I used the subsequent winter to develop an action plan before the next year's CSA onion deluge began: French onion soup.  It's simple, delicious, and best of all, requires three large onions.  Although it's possible to make a vegetarian version, for me French onion soup sans beef broth is one of those "just because you can, doesn't mean you should" types of things.

To make this batch of French onion soup, I used some deliciously sweet Vidalia onions from the grocery store.  I know that the mozzarella cheese isn't authentically French, but it's what we always have on hand.

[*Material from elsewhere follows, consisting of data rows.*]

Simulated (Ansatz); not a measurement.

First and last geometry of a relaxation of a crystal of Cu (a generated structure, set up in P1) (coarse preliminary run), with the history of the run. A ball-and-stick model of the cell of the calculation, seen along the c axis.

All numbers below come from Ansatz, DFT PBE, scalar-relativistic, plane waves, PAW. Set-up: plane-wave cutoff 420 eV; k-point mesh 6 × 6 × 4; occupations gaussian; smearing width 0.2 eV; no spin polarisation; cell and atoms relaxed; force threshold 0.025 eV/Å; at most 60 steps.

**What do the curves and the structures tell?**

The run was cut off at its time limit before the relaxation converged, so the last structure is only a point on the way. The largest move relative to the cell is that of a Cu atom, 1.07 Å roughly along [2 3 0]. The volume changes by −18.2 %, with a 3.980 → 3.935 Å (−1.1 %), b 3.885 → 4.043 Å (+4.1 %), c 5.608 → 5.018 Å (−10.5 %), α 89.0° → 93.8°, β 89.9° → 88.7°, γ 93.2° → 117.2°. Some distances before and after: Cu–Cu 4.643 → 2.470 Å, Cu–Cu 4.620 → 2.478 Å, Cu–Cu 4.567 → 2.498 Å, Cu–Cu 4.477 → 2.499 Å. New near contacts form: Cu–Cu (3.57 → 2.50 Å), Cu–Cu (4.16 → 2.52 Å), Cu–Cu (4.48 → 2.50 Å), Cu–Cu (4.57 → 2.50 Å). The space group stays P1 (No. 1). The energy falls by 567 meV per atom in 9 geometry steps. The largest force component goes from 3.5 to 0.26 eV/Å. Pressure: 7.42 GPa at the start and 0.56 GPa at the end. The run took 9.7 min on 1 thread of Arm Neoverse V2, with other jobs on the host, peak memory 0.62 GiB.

Adapted from the Betty Crocker Cookbook

Serves four

Ingredients:

French Onion Soup Ingredients  
  • 2 tablespoons butter
  • 3 large onions, sliced and separated into rings
  • 2 10.5 ounce cans condensed beef broth
  • 1 1/2 cups water
  • 1/8 teaspoon pepper
  • 1/8 teaspoon dried thyme
  • 1 dried bay leaf
  • 4 1-inch think slices of French bread
  • shredded mozzarella cheese

Melt butter in a Dutch oven over medium-high heat and add the onions.  They should just about fill the Dutch oven to the brim.

Onions before cooking

Cook the onions for 10 minutes, stirring occasionally to coat all of the onions with butter.  Reduce heat to medium-low.  Cook for about 40 minutes, stirring every five minutes or so, until the onions are golden brown.  The volume of the onions will shrink dramatically.

Onions after cooking

Stir in the broth, water, pepper, thyme, and bay leaf.  Bring to a boil, cover, and reduce heat.  Simmer for 15 minutes.  Remove bay leaf.

Meanwhile, toast bread.

Ladle soup into 4 oven-proof bowls (do not use glass bowls, as they may shatter under the broiler).  Place a piece of toasted bread in each bowl and sprinkle with mozzarella cheese.  Put the bowls of soup on a baking sheet and broil for about 2 minutes, or until cheese is bubbly and golden brown.

French Onion Soup

Note: since Mike and I are a family of two, we have leftover soup for lunch the next day.  If your workplace break room doesn't feature a broiler, you can place the toasted bread and cheese in the bowl of soup for the last 30 seconds or so of microwaving.  The cheese won't brown, but your French onion soup will still handily beat out instant Ramen noodles in the taste department.